Linux/FOSS

Building the Perfect Computer

November 24, 2012

I was about to call this post ‘Building the Perfect Operating System’ but not only would that alienate every person I want to read this, it would also be misleading, as in this case the operating system in question is purely a means to an end.

The post is inspired by reading an article on Genius (turns out I’m not one ;-)), which asserted that Steve Jobs was the latest in a timeline which stretched through Aristotle, Galileo, Newton, Edison and Einstein. This labelling of Jobs as a genius is something that doesn’t sit right with me. Surely he was a salesman, a businessman, a leader with a keen eye for the market? He’s sometimes labelled as an inventor, and yet Steve Wozniak is identified as the engineer in early Apple, while Jony Ive seems to get plenty of credit for the iconic Apple designs since the late 1990s.
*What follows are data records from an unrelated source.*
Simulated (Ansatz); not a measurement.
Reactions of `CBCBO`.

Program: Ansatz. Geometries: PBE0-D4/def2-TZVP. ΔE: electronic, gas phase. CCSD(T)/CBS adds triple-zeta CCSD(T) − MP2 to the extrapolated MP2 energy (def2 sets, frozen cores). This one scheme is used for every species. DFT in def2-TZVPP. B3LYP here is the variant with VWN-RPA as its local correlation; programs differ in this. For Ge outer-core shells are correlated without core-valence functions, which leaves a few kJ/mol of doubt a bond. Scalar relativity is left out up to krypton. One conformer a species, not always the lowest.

So I set out on a Google-trek to find out what Steve Jobs’ achievements were, in the most direct sense. Turns out: very little, but he did have a skill, which was the ability to:

  1. Bully people into producing design after design after design, even when the first one was fine;
  2. Choose the very best from all the choices he now had, and perhaps tweak it for final refinements

So while he could not engineer a new product on his own (this was not the nature of his Grand Vision), he could extract the very best from people, even if he had to be a bastard while going about it. It was the hundreds of choices he made, and the demands he put on his engineers and designers, which made the Macintosh and the many iDevices the popular products they are.

The main problem I have with these devices, though, is that they are closed. But this was not because Jobs wanted full control, and a captive audience. It was because he had, in his own mind, created the Perfect Product. It’s well known that the iPhone and iPad developed from Jobs’ dissatisfaction with the way phones and tablets were developing. He set out to perfect these types of devices, and so why bother creating more than one of them at a time? And why allow people to mess with it, if it was perfect already?

Open and Perfect

The Free and Open Source Software (FOSS) way is different. It recognises that what is perfect for you is not perfect for me, and vice versa. It states that a user must be allowed the ability to tweak, change and adapt a program to her needs.

This makes perfect sense to another engineer, but a lot less sense to a non-engineer. For someone who does not program, what difference does it make? Despite not being an engineer myself, I recognise the difference, in that I know that the development process has its advantages, even to me as an end-user.

But there lies the difficulty for Linux distributions such as Ubuntu which strive for mainstream (non-engineer) acceptance. They first must run the gauntlet of the early-adopting, Linux-using engineering class, and any attempt to create a Perfect, no-need-to-tweak system attracts howls of derision and accusations of restriction and selling out.

A Perfect and Open home computer would therefore have to be tweakable, but can it be created so perfectly that no one would want or need to? Could we then dispense with the buttons and sliders which create options and potential confusion at the same time?

Usability etc

What’s needed in a home computer is a minimum of fuss to allow maximum productivity. As much as I like Linux, the two things which have reduced my ability to Do Stuff are:

  1. Getting my damn software and hardware to work the way I like it;
  2. Tweaking the hundreds of options which an open platform allows.

I know I can steer clear of options, but it’s just so hard! 🙂 In the short time that I used a Mac (iBook) I realised after a while that I never changed any settings, which is totally unlike me. I then realised that there was little to change, and what was changeable was already set up in the best way.

So if we approach a lack of buttons and sliders from the point of view that such minimalism increases usability, and if we can create the Perfect Device so that such gizmos are unnecessary (as I believe Apple have), then surely this is a good thing! And this especially applies in the FOSS world, where the ultimate tweak is available: the ability to switch distributions altogether.

So, with a nihilistic frame of mind which says ‘make it perfect and damn the critics’, how do we go about creating the Perfect Device, inspired by the example of Steve Jobs, who probably wasn’t a genius?